Well, I would call the following a list of "Smelly Cheese" composers.
These are basically 20th century composers influenced in one way or
another by "the emancipation of the dissonance" and/or microtonalism,
polytonality, etc. I found that after I started listening to this type
of music, I was spoiled -- I couldn't go back to eating Velveeta and
Mild Cheddar, or to listening to bombastic 19th Century composers
hurlling major triads at me. The problem is that these composers will
not make you very popular with your neighbors, girlfriends, coworkers,
etc. If you listen to Robert Schuman you will hate these composers. If
you listen to Cecil Taylor and Ornette Coleman (on the other hand), or
maybe to Captain Beefheart, you will know exactly what's going on.
Smell Cheese. Fine Brie. A Liederkranz of music.
My main nominee at the moment would be Vartein Valen, the greatest Norwegian composer, one of the last great symphonists, composer of some of the greatest 20th century piano works after Schoenberg, and absolutely exquisite orchestral songs. I have decided that he was a genuine genius. I think that Alan Pettersson is now pretty well covered and recognized, and now needs performances more than he needs recordings. The great leader of 20th century Scandinavian composers, Hilding Rosenberg, is in fairly good shape via nice recordings of his quartets, etc. I think that there are some key works of Karl-Birger Blomdahl remaining to be recorded. I guess that's about it for Scandinavia.
There's a wonderful generation of American composers influenced by Schoenberg who are in danger of being completely lost in favor of minimalist sludge: My primary candidate here would be Wallingford Riegger, but there were many other interesting composers from the twenties through the sixties, including Alvin Etler, Ross Lee Finney, etc. who combine (to greater and lesser extents) the "emancipation of the dissonance" and in some cases serial techniques with a genuine "American" feeling (Riegger's Fourth Symphony is a great example of this). To repeat, this is a an area (out of national pride also, by the way) that deserves more exploration. (A footnote belongs here to look into Schoenberg's lesser known pupils, both European and American -- Hoffman, Adolph Weiss, etc. -- who were sparesely represented on recordings during the LP era, but who have now disappeared totally from sight).

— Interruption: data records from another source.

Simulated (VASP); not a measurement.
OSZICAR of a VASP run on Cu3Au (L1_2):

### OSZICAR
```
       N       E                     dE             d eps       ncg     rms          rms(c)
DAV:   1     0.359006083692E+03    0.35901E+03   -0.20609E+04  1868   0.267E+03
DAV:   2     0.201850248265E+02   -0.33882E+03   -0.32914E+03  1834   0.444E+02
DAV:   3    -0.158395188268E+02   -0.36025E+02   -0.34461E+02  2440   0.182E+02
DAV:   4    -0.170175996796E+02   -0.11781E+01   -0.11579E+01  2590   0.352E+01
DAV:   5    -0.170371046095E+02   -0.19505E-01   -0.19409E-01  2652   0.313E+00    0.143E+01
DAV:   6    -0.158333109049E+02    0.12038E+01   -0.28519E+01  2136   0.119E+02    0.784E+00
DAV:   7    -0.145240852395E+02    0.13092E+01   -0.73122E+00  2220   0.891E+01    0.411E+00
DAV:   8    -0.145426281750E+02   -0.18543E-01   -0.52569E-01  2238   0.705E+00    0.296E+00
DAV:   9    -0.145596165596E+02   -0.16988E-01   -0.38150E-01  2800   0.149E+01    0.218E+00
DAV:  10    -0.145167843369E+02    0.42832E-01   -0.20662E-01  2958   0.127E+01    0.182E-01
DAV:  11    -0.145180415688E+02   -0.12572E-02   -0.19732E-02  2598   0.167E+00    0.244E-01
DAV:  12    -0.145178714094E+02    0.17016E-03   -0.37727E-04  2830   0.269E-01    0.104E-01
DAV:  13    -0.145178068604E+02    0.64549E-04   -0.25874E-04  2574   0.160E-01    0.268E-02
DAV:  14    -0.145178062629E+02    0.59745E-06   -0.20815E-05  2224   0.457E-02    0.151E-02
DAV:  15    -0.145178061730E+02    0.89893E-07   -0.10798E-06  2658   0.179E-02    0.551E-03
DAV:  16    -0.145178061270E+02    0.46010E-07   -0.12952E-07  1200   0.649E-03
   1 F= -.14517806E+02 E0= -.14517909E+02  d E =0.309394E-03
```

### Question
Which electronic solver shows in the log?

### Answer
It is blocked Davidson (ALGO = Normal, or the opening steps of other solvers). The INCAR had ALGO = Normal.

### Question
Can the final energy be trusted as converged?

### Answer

Of the Brits I'm a member of the Brian Society, and you've already got him on your list. Humphrey Searle and Still (the Brit, not the African American composer) are in the process of being completely forgotten. Searle was very much influenced by Alban Berg, rather than by typical British pictorialism. I know two of his symphonies via old, long out-of-print Lyrita LPs. Frankel seems promising on the basis of several recent CPO releases. Alan Rawsthorne was a mixed bag: His piano concertos (recently released on CD) are kind of typical world-be crowd-pleasers that have a sort of dated forties/fifties feel, but his quarters (once available on LP) and his solo piano works are another matter entirely -- truly wonderful, deeply felt chamber music. I think that there's more to be discovered here. You'd never believe from the couple of Hispanic schtick pieces that have occasionally turned up on recordings, but Roberto Gerhard was a serious composer, whose chamber music in particular deserves attention.
As a footnote to the Brits, Priaulx Rainier was a very interesting (if I recally correctly) South African woman composer who had one or two pieces on disc in the LP era. She fits in very nicely with this group, I should say.
Farther afield, Julian Carillo, the Mexican microtonalist, was a wonderful composer: Only one of his works (the MASS FOR POPE JOHN XXIII) was ever available on a U.S. label(CRI), but many works were available at one time on Mexican LP's: PRELUDE TO COLUMBUS, HORIZONTES, etc. These would get a great response among the "New Age" crowd, and have the virtue of not being maddeningly repetitious (like most of that type of music). Carillo'w felow microtonalist Alois Haba is finally getting a plethora of recordings -- in the LP era there was one Supraphone disc of quartets and that was that. If you like the other composers on my list, you'll like him, I think.
Of the German/Austrian school, thanks to CD's most of the composers are decent shape, but more needs to be done for Ernst Krenek (thanks to CPO we now have two symphonies and the quartets -- but lets get more the orchestral works, and that wonderful vocal chamber piece SPATLESSEN). Thanks to the LaSalle Quartet and Paul Zukowsky, Artur Schnabel has had some fring recognition as a composer, but deserves much more -- he was a real original, you can't pigeon-hole him. I think that most of the great works of Zemlimsky are finally pretty well known, thank goodness, and the same goes for Franz Schreker (with posthumous apologies to Ernst Krenek for mentioning him and Schreker in the same paragraph).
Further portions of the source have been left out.